Mr. Speaker, I clearly hit a nerve. I have indicated already that there are many circumstances where the legal system needs to do what it needs to do to deal with very violent circumstances within families. That is important. I am not denying it.
It was not I who compared the legislation to the Titanic, but Robert Harvie, a family lawyer, mediator and arbitrator. He is also the advisory board member for the National Self-Represented Litigants Project, and past law society of Alberta bencher. This is a man who knows his stuff. He indicated:
While we uniformly acknowledge how damaging and inappropriate litigation is to resolve family disputes, at the same time, at the same time, funding and support for alternate forms of resolution is so scant as to be almost nonexistent, while the funding for the litigation machine only grows.
I personally know of scenarios where couples find themselves in an overwhelmingly difficult circumstance, where both individuals realize they are facing divorce and know that they have to get through that process and are very concerned for their children. I am talking about scenarios where we could do a great deal more to help couples deal with the circumstances they are facing through other methods than having to go through the legal system, where lawyers charge huge amounts of money and litigation is the natural path for them to take.
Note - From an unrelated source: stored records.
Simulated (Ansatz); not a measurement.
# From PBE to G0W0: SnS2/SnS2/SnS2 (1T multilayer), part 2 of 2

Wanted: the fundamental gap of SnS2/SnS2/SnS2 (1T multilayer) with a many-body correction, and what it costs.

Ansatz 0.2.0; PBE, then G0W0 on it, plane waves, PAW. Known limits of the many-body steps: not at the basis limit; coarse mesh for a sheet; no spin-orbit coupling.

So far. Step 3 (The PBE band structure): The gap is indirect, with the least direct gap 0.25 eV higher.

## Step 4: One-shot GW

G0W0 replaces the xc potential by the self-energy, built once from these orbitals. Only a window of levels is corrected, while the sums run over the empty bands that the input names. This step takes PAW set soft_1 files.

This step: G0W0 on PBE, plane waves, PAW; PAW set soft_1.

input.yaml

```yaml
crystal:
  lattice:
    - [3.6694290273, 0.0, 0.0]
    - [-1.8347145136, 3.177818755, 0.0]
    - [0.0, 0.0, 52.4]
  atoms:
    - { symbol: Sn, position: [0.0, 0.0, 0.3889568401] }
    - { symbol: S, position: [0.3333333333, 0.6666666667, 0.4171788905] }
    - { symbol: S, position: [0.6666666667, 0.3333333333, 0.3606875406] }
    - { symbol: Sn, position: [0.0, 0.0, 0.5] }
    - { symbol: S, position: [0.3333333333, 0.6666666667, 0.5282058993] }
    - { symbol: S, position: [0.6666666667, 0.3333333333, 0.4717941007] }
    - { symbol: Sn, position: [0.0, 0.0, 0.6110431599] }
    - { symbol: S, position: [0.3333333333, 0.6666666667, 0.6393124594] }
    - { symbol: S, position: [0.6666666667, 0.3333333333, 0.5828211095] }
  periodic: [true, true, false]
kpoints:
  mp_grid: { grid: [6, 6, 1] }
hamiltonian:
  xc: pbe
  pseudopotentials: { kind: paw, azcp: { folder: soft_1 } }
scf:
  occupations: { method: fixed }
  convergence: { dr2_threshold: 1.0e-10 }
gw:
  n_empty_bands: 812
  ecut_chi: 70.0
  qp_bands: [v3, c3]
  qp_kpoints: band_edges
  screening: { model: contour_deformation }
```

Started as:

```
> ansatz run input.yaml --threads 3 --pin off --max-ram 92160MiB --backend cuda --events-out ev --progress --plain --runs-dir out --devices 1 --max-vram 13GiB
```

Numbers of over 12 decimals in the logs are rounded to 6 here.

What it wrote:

This is unlike what my friend did, an amazing lawyer who solved most of the issues that came to his desk through arbitration and mediation without going to court and without expensive litigation. That is the point I am trying to make. That is not a priority of the legal system when people within it are told to go work at legal aid, rather than the government investing within Canada in these types of services in our legal system to see healthy families continue to thrive.